Our analytical needs are multiple and sit at both the portfolio and company level. We need to be able to:
This year a dataset with reported and relatively high confidence estimates became available for the small-cap universe. We incorporated it into our research management platform and using that as a base, have cross-checked it against reported information and started a conversation with some of the larger companies in the small-cap universe who appear to be outliers. As always with data projects, we learnt a few things during the process:
We are now able to see (at the click of a button) the Weighed Average Carbon intensity of our portfolio vs the index both at the aggregate, sector and company level. We were pleased to see that the portfolio carbon intensity is lower than the index without having expressly controlled for emissions.
We are also able to track changes in intensity through time.
Finally, we used this as an opportunity to think about how the data might be used to reward companies that are making a genuine difference to climate change transition. If we think from first principals about what has to change between 2020 and 2050, companies with emissions intensive operations will need to invest in their asset bases (probably out-of-cycle) to lower their emissions intensity. The role financial markets play in that equation is to both provide the capital necessary for the transition and to reward the improvers with a lower cost of capital. Alongside a transition of the existing asset base, financial markets have a role to play in funding new technology solutions in a range of energy market and industrial equipment verticals.
When we look at the Australian small cap universe, the companies with the lowest emissions intensity tend to be in that position naturally (due to business model or industry). As a result, they are unlikely to ever have a significant role to play in moving the economy further towards net-zero. Holding a portfolio of these carbon-light businesses might feel good, but in practical terms, your incremental capital investment (reinvested profit sitting inside each company you own) isn't actually being spent on the effort to transition to net-zero.
On the other hand, some of the more emissions intensive businesses (such as Viva Energy) have a significant role to play in transitioning their asset base to net-zero and in the absence of government policy can choose to invest or not invest. We think companies who have higher emissions intensity but show big improvements year on year because they're investing incremental capital to facilitate transition should be rewarded for their efforts. And we think investors who truly want to ensure their money is contributing to transition in the most impactful way should be thinking about how their captive incremental dollar of capital spend is being put to work.
Over 2022 and beyond we will use our new dataset to explore these ideas further.

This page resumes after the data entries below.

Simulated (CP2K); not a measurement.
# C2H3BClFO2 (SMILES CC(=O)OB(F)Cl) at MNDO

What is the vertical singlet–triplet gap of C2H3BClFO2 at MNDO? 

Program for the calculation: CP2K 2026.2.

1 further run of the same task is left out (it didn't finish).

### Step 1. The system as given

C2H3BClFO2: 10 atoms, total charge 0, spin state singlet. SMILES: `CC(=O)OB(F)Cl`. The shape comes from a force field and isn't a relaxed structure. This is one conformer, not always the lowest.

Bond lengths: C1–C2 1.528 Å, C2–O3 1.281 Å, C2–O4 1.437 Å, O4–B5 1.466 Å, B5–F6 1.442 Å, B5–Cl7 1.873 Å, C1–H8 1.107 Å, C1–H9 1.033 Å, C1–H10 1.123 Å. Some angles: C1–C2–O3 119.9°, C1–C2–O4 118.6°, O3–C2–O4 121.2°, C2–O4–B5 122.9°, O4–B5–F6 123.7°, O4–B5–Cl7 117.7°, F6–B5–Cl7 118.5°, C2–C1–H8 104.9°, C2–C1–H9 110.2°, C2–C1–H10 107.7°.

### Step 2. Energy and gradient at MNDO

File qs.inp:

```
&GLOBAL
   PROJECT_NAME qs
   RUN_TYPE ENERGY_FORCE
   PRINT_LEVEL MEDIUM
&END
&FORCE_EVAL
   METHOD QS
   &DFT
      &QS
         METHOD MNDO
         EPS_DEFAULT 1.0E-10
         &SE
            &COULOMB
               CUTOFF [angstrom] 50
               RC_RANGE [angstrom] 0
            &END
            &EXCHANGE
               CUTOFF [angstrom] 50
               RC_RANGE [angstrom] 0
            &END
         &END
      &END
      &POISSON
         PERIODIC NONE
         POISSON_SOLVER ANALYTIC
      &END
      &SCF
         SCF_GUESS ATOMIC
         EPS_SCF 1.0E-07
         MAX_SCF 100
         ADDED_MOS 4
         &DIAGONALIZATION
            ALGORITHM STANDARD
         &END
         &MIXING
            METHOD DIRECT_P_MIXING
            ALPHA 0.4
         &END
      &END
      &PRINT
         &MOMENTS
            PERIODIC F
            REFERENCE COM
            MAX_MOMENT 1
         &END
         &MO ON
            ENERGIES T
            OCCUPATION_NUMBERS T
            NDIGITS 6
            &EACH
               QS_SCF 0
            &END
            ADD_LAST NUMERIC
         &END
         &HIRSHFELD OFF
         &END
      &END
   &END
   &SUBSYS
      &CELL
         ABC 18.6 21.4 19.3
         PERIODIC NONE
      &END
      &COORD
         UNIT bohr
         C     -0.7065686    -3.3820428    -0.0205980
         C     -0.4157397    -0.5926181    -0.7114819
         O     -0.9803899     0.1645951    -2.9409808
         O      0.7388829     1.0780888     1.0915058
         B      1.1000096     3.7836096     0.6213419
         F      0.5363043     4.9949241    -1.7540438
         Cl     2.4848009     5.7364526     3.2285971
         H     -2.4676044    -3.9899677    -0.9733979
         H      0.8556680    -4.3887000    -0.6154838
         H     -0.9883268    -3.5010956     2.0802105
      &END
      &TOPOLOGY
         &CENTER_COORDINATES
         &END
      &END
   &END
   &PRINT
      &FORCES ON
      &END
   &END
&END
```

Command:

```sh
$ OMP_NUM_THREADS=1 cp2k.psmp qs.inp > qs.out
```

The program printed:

In 2018 the Australian Government passed the Modern Slavery act. Any business with revenues over $100m is required to prepare a modern slavery report that outlines risk of exposure to modern slavery in the operations and supply chains of the company. These reports are supplied to the Australian Government and are generally made public on company websites. Our objective in incorporating Modern Slavery into our Social scorecard in 2021 was to analyse the statements produced by our portfolio holding companies and understand how each company identifies and manages the risks. Modern Slavery is what we think of as a slow-burn hidden reputational risk. A public exposure of particularly bad corporate actors has the potential to lead to large customer boycotts, fines or the need to re-point a global supply chain to higher cost suppliers. A better understanding of just how focused a company might be on these hidden risks can help us avoid or weight the portfolio away from companies with higher exposure.
We are now able to see at the portfolio level, what percentage of our portfolio isn't reporting on modern slavery. We will use this to guide some of our ESG engagement in 2022.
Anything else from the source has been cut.